Back to Weathered Chromes

Artist Statement

Recently, while cleaning out my archive, I found a handful of slides damaged by heat and moisture from storage. The images appeared melted from six decades of time; cracks and crazes cut across otherwise plain pictures of my family and home. Peeking through the surreal, swirling patterns were recognizable figures: my son Robb, a swingset, and the trees around my home. I instantly loved the look of these slides—the damage evoked time and memory in a surreal way.

I immediately set out to recreate these damaged images using excess slides from my archive. I piled up hundreds of unwanted slides taken around the world and at home, and I left them out on my deck for nature to alter. After a few weeks in the elements, the slides took on a completely new look. Water, heat, and time washed out their emulsion thus creating rivers, cobwebs, and bullseyes on the original images. Colors combined together in swirling, psychedelic patterns to create painterly photographs. For these new images, the figures vanish and leave only small clues of their original subject matter. Nature created this new reality.
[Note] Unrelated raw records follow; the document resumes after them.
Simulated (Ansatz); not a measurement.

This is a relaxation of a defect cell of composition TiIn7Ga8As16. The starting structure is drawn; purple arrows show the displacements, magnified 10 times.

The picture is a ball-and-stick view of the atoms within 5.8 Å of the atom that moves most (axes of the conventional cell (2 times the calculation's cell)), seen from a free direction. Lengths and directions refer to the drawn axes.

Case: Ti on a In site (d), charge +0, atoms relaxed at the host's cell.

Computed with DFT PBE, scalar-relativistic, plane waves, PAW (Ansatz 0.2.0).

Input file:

This deconstructive act turned the straight photographs into unusual, dreamlike images like the ones I had found. Many of these images retained their original figurative qualities; however, several turned abstract. For some, traces of the original peek through and reveal the truth of the original image. Bits of seventies fashion, the boot of a horse rider, the Taj Mahal, and other just-recognizable remnants uncover the origins of these abstractions. The finished photographs tell a story of time, place, and the delicate nature of the source material.